Though contemporary and proximate both the civilizations were marked different in their theology. The Egyptian believed that after death soul descends into the underworld where it is judged by Osiris based on the life on the Earth and eventually it will return to the body. This belief led to the mummification of body and construction of tomb. About 1800 B.C Egypt was conquered by Semites known as Hykos. In their two centuries of rule the Hykos must have spread the Egyptian civilization in current day Syria and Palestine (Phoenicia).


In Mesopotamia Sumerians were the rulers. They invented cuneiform writing. Later Semites conquered the Mesopotamia and learned the cuneiform from Sumerian. Initially there were many independent cities but eventually city of Babylon became supreme and every other city became its subordinate and the God of Babylon ‘Marduk’ become the supreme god. Babylonian culture unlike the Egyptian was more concerned with happiness in this life rather than in after life. It was more scientific. The division of circle in 360 degrees, days in 24 hours, prediction of lunar eclipse were discovered by the Babylonians.

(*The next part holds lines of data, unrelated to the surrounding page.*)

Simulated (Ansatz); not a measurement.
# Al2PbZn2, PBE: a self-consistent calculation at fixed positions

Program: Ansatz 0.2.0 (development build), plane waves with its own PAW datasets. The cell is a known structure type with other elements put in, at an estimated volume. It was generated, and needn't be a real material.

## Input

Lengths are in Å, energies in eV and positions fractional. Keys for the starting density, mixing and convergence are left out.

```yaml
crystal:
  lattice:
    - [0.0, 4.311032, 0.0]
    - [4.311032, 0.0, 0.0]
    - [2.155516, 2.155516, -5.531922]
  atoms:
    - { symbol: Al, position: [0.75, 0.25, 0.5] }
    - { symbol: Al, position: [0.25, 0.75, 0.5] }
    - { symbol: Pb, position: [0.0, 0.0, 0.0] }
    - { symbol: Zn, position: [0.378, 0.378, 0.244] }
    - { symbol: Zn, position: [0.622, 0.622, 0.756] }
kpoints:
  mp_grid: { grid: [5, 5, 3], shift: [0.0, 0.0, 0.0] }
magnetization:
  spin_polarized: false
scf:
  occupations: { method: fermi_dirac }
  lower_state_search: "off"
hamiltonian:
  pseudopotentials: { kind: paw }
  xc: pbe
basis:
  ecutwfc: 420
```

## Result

The civilization of Egypt and Mesopotamia and was agricultural. The surrounding cultures were primarily pastoral. Gradually maritime trade developed. In commerce the island of Crete seems to have been pioneers. For about eleven century i.e. from 2500 BC to 1400 BC Minoan culture is believed to be existent in Crete. Minoans were artistically advanced culture. The Minoan were in close touch with Egyptians and also had proximity with Syria and Asia Minor. They worshipped goddesses and most prominent was the ‘mistress of animals’ who was a huntress and probably source of Artemis (The Greek goddess of hunting). Before the destruction of Minoan culture; it spread about 1600 BC to mainland Greece.

The Greek Civilization

In mainland Greece the civilization that existed is called the Mycenaean. The origin of Mycenaean is uncertain but it can be conjectured with a lot of certainty is that at least the aristocracy consisted of fair haired invaders from north, who brought Greek language with them. The Mycenaean came to Greece in three successive waves, first the Ionians, then the Achaeans and last the Dorians.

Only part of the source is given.